Tricky depreciation on a condo

5 Replies

Hello everyone,

I am trying to figure out how to depreciate my rental property. Any help would be greatly appreciated!

Here's the details. We bought the condo in 2006 (towards the height of the bubble..) for around 180k, lived in it for about a year then moved away. We didn't know anything about depreciation and failed to take advantage of it while initially renting it out. After about 3 years of renting, we moved back in. After 4 years, we moved out and are now renting it again; and are more educated on the way rentals work. We want to depreciate it for tax purposes but are unsure exactly how to do so because of buying during the peak of the market. The market value of the property is now about 140k. Do I depreciate based on the purchase price and upgrades to the property, or depreciate the market value?

Thanks again for any advice!

-Kevin

@Kevin Roy

You have a very unique scenario.

When you convert a personal residence to a rental property, you depreciate the property based on the FMV at the date of converting it to a rental property.

You are also required to take depreciation...which you did not do. You can normally "catch-up" the depreciation if you missed depreciation in the past by filing a "change in accounting" form. However, you also changed it back to a personal residence for a period.

Furthermore, it may be hard to find out what the FMV of the property when you initially converted it to a rental.


All in all, you have a very unique scenario...The accountant you go with may have to research a couple court cases to see how to properly fix your issue.

@Basit Siddiqi

Thank you for your reply! So I was under the impression that you could add any improvements to the property and things like points paid during the purchase price and depreciate that total price. Is that only for pure investment properties and not personal residence turned into rentals?

Originally posted by @Kevin Roy :

Hello everyone,

I am trying to figure out how to depreciate my rental property. Any help would be greatly appreciated!

Here's the details.  We bought the condo in 2006 (towards the height of the bubble..) for around 180k, lived in it for about a year then moved away.  We didn't know anything about depreciation and failed to take advantage of it while initially renting it out.  After about 3 years of renting, we moved back in.  After 4 years, we moved out and are now renting it again; and are more educated on the way rentals work. We want to depreciate it for tax purposes but are unsure exactly how to do so because of buying during the peak of the market.  The market value of the property is now about 140k.  Do I depreciate based on the purchase price and upgrades to the property, or depreciate the market value?

Thanks again for any advice!

-Kevin

Hey Kevin, 

So as mentioned depreciation is not option- so you need to go back and use a special form to account for that missed depreciation. 

When you convert to a rental you depreciate it based on the LOWER of the purchase price, or the FMV at the time you converted it.

There depreciation schedule would basically pause for those years you moved back in, and continue on the same timeline once it was moved back into being a renal. 

Any upgrades and renovations come into account as well. 

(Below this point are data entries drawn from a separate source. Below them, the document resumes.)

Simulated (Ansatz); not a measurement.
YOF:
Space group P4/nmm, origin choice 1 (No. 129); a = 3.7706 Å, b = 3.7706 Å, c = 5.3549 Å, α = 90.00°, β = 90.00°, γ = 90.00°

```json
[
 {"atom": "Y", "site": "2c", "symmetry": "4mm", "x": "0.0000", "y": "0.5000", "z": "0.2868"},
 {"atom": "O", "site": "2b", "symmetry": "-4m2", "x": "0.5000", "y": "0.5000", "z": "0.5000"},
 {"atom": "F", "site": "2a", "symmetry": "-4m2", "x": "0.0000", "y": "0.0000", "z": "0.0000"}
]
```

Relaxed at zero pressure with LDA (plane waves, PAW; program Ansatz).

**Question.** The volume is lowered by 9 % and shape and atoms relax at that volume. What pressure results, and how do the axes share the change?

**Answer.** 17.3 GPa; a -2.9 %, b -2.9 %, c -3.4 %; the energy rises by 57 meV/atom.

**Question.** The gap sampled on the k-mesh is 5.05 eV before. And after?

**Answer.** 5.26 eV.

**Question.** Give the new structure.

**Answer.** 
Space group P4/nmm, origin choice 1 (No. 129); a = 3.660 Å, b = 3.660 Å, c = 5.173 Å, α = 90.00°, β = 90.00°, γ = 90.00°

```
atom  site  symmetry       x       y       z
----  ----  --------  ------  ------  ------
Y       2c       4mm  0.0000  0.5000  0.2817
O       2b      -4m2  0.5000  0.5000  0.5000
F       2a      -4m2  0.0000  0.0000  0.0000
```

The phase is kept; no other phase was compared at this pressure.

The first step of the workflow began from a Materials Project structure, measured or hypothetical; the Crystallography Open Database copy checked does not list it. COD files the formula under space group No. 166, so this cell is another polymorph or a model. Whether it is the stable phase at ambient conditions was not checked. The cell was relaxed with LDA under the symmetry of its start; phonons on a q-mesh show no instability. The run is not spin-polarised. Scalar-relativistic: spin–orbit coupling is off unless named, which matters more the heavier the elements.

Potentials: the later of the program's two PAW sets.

@Kevin Roy I think you are only required to keep tax revords for 3 years so the first rental period in no longer of record...as if it never happened. You didnt depreciate so no harm no foul, imo. But now do everything correctly...first thing is to go to the irs site and read the official instructions...they tell you how to come up with cost basis...and not 100% trust people on the internet for tax advice. You can trust jk lasser or nolo...established (20-40 years) book publishers with editorial staff that check for errors.